We invite you to explore Texere and make your own discoveries!

Professor Emilie Pine
Research Director, School of English, Drama & Film, University College Dublin

"Today and always, there will be an obligation to pass on to the new generation the tradition of liberal scholarship... ...and to bring the understanding of things and human actions to everyone."

– Sir Frank Macfarlane Burnet

Research at the School of English Drama & Film

The UCD School of English, Drama and Film has a long-established reputation for research excellence. We fulfil the core vision of the University as a ‘research-intensive university with global standing and impact where a preeminent, diverse and inclusive scholarly community of students, faculty and staff work in partnership to contribute to the development of Ireland and the world.’

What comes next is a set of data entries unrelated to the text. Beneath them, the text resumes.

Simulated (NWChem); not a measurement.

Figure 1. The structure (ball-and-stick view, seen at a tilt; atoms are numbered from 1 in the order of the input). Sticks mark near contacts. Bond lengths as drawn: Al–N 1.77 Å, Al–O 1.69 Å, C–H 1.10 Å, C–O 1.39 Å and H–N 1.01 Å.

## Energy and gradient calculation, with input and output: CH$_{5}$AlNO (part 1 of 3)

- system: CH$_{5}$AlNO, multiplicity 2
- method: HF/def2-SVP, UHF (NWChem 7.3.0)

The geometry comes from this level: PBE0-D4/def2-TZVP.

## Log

We are a large, diverse, research-active School with an international reputation, a key role in shaping national cultural debates, and a commitment to the delivery of high-quality research-led teaching. Our scholars occupy key roles in the national arts sector, with ongoing relationships with institutions such as the Irish Film Institute, the Abbey Theatre, Smock Alley Theatre,Gaiety School of Acting, the National Library, Marsh’s Library, and Dublin City Council. Researchers in the school are leading players in international professional organisations, and hold editorships of three international journals.

The School is currently ranked in the Top 50 (#41) in our subjects in the QS World Rankings 2022.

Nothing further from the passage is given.